Meanwhile, the need was felt to professionalize instrumental music: after Mendelssohn’s death, the Academy of Music had gone into a period of decline, especially in the 1860s. A National Training School for Music was set up in 1876 on the initiative of Prince Albert, under the direction of Arthur Sullivan. It proved less than successful and in 1883 was merged into a new establishment, the Royal College of Music, founded (again on royal initiative) with the express aim of matching the professional standards of the Continent (“a School which shall take rank with the Conservatories of Milan, Paris, Vienna, Leipsic, Brussels, and Berlin, – a School which shall do for the musical youth of Great Britain what those Schools are doing for the talented youth of Italy, Austria, France, Germany, and Belgium”). Besides this quality-raising aim, there was also the realization that a national school of musical composition was needed for ideological-political purposes: “The object is inspiring in every part of the Empire those emotions of patriotism which national music is calculated so powerfully to evoke.”
The absence of a characteristically national musical idiom had become irksome following the decline of mid-century Saxonism: there was neither a successor to Mendelssohn, nor, as yet (barring the incidental works of Macfarren), a nationally-themed opera tradition. Already in 1838, Chappell’s publication of folk-song melodies (National English airs) aimed “to give refutation to the popular fallacy that England has no National Music”. The 1865 publication of An introduction to the study of national music, by Carl Engel, a German musicologist living in London, added to the anxiety of not having a national style. These anxieties were addressed when an incipient folk-song revival meshed with the emergence of a new generation of composers at the Royal College of Music. Here, Charles Villiers Stanford, Hubert Parry, and Alexander Mackenzie were among the leading instructors (representing, symbolically, the Irish, English, and Scottish components of the UK). The College positioned itself as a rival to the older Academy by becoming a “hub” for the composers who would determine the profile of what came to be known as an “English Musical Renaissance” – something proclaimed by the music critics of The times in the early 1880s.

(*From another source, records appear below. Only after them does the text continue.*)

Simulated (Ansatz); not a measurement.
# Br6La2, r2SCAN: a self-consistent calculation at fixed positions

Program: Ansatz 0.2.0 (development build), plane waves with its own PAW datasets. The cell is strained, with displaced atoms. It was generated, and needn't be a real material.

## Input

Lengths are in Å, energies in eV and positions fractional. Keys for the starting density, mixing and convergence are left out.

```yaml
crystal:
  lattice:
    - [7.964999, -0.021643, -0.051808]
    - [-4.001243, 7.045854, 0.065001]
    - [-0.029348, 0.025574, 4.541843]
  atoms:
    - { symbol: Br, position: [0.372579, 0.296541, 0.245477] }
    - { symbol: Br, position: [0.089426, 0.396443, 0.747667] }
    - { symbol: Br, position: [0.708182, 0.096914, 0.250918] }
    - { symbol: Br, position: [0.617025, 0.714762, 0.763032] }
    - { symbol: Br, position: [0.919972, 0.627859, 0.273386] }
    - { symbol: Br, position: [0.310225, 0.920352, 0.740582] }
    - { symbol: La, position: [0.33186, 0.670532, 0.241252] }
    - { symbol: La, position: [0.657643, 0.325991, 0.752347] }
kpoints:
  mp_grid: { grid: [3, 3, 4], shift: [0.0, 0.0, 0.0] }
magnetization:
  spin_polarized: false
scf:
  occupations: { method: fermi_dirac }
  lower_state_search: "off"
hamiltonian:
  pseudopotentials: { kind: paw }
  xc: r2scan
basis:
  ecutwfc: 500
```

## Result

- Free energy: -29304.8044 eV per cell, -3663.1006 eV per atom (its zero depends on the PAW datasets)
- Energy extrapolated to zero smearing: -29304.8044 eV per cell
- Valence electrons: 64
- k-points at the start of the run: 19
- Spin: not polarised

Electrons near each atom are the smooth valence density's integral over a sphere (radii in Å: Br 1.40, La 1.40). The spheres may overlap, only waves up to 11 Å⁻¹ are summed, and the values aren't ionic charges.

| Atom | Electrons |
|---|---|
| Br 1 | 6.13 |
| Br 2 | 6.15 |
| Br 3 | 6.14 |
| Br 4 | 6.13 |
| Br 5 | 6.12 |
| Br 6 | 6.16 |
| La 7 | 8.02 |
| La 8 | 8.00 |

With the exception of the independently-trained Edward Elgar (whose fame as a composer was established at the Birmingham and Three Choirs Festivals), all major composers of the self-proclaimed “English Music” school were connected to the College, notably Vaughan Williams, Gustav Holst, and the recorder-, lute-, and harpsichord-builder Arnold Dolmetsch. They took a national-historicist inspiration from the madrigalists and choral composers of the late 16th and early 17th century (Tallis, Byrd, and Dowland), which inspired modal melodies and harmonizations rather than the established diatonic (major/minor) keys. Since many of those earlier melodies had served for hymns in the Anglican hymnal, or for choral works sung during Anglican services, the compositions of, notably, Vaughan Williams had a strong osmosis with England’s religious music; Vaughan Williams himself was involved in the preparation of The English hymnal (1904-06), and many of his compositions lent themselves to choral or (para-)religious performance, with a stately progressing melody over a strongly marked bass line. Thus Elgar’s Pomp and circumstance march (1901) became the tune for the anthem Land of hope and glory, and Holst’s Thaxted-theme (from The planets) was adapted to fit Cecil Spring-Rice’s verse I vow to thee, my country. Indeed, many composers reached their audience through the existing festivals. Vaughan Williams’s sister Margaret set up another one of these in 1905 in Leith Hill near Dorking, intended for choral societies, with the composer as its regular conductor. Accordingly, cantatas and oratorios are heavily represented in the compositions of Vaughan Williams and Elgar.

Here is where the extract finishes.